Bitterns eat fish, therefore a crucial component in maintaining their population is to ensure there are reedbeds in water that have sufficient fish of a suitable size for bitterns to catch and eat. A UK biodiversity action plan for bitterns is directing the conservation effort and in the past 15 years two national projects have secured funding from the European Union LIFE Nature Fund to restore and create new reedbeds for these elusive birds.

Bitterns in Herts

At present, while bitterns do spend winter in Hertfordshire they haven’t yet bred, in spite of the occasional booming bird in early spring. The most reliable place to see bitterns in the county is at the Herts and Middlesex Wildlife Trust’s Amwell Nature Reserve, but it’s no happy accident that bitterns visit here. The reserve is now one of the most biodiverse in the country, a site of special scientific interest and part of the internationally-important Lee Valley Special Protection Area. A carefully designed restoration plan, complemented by a huge amount of voluntary conservation work over the past 35 years, has resulted in a reserve which is enjoyed by thousands of visitors every year.

In addition to Amwell, sightings of bitterns have also been made further up the Lee Valley at Rye Meads Nature Reserve, in former gravel extraction pits in Cheshunt, Tring Reservoirs, Hilfield Park Reservoir at Elstree and Stocker’s Lake, Rickmansworth. With only 23 hectares of reedbed in Hertfordshire and probably only half of that wet and containing suitable fish populations, there is much work required to ensure bitterns continue to visit the county.
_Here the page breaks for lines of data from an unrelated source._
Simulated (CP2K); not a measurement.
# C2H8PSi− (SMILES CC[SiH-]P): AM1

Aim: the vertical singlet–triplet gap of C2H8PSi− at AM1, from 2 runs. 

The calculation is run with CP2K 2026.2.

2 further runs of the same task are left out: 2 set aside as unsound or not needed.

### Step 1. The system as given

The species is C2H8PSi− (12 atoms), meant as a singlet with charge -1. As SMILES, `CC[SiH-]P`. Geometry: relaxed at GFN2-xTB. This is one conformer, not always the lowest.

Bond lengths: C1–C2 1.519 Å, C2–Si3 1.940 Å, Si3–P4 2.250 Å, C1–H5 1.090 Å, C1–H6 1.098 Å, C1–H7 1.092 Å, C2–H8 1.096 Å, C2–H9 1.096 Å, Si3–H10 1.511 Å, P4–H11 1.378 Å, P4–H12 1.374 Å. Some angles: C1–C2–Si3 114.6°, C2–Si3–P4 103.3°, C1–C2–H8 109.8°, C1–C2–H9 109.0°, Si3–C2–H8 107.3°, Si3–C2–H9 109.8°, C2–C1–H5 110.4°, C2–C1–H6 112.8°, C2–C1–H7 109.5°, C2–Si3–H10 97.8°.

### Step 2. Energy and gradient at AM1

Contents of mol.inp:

Award-winning conservation

In October 2015, Herts and Middlesex Wildlife Trust won a judge’s commendation at the Campaign for the Protection of Rural England Hertfordshire awards for its work on the reedbeds at Amwell. The work, funded by Veolia Environmental Trust, East Herts District Council and Herts County Council, was completed last June and created new ‘rides’ cut through reedbeds, new ditches, re-profiling of the lake edges and expanded bays to create new feeding habitats along the wetland margins. This work has helped to create a habitat for bitterns that will hopefully see them booming in greater numbers in Hertfordshire in years to come.